Task 1:
Choose 5 major censorship and regulatory events from the list in the link that impacted NZ media regulation in our history, that you feel are significant and write a brief summary of what they were;
1.) 1892: The Offensive Publications Act 1892 was New Zealand's first censorship legislation
2.) 1916: From March 1916 the Government had the power to ban films about the war in Europe
4.) 1938: Comics banned under the new import licensing regulations
"When introducing the 1976 Bill to Parliament, Internal Affairs Minister Alan Highet made it clear that his intention was to liberalize film censorship. He hoped, he said, that New Zealand would 'move towards the maturity of attitude whereby the abolition of censorship for adults can eventually become a reality."
The fundamentals of the Act as they relate to censorship still stand. Out went the references to 'public order and decency' dating from the 1916 Act. The sensor was required to determine only whether a film 'is or is not likely to be injurious to the public good'. In determining injuriousness to the public good, the censor was required to take into account a number of specific criteria. These included:
-the likely effect of the film on its audience;
-its artistic or other merits;
-the way in which the film depicts anti-social behavior, cruelty, violence, crime, horror, sex, etc;
-the 'extent and degree to which the film denigrates any particular class of the general public by reference to the color, race, or ethnic or national origins, the sex, or the religious beliefs of the members of that class';
-other relevant circumstances, such as likely time and place of the exhibition'.
Task 2:
1.) Write down some key points about who is in control of censorship in NZ
- Censorship in NZ has been around since 1850 and is now being run by the "office of film and literature classification". Under the act in 1993 called the "Films, videos, and publications classifications in 1993". (OFLC) is the government agency that is currently responsible for the classification of all films, videos, publications, and some video games in New Zealand. It was created by the aforementioned Films, Videos, and Publications Classification Act 1993 and is an independent crown entity. The head of the OFLC is called the Chief Censor, maintaining a title that has described the government officials in charge of censorship in New Zealand since 1916.
2.) Write down what the first video game banned in NZ was and why
- Manhunt was the first game banned in New Zealand for graphic violence and depictions of cruelty.
3.) Write down the main points to note about the films, videos, and publications classifications act of 1993 and how that changed things in NZ for media regulation.
- The passage of the Films, Videos, and Publications Classification Act 1993 merged the previously separate Indecent Publications Tribunal, Chief Censor of Films, and the Video Recordings Authority into a single agency, the Office of Film and Literature Classification (OFLC). This agency presides over censorship in New Zealand to this day.

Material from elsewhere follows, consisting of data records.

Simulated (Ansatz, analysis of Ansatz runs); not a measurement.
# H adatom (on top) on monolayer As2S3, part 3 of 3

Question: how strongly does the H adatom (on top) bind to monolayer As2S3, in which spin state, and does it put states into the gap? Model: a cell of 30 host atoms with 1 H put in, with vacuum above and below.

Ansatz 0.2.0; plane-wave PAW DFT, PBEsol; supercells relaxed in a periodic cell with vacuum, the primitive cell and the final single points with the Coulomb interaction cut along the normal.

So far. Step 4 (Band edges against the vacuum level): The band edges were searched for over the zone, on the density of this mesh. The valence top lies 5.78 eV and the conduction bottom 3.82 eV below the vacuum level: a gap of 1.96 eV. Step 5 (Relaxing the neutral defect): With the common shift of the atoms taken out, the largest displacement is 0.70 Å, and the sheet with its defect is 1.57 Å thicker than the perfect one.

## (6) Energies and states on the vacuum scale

- Under this Act, films, videos, DVDs, and video games have to go through the OFLC for classification and labeling, while books, magazines, music, and newspapers are only processed when a complaint is raised about them by a third party. While it was always mandatory for a film to have a physical label displaying its classification, similar rules for print media were not put into place until 2005, where an amendment to the Act required that print media given a restricted classification have a physical label denoting this classification.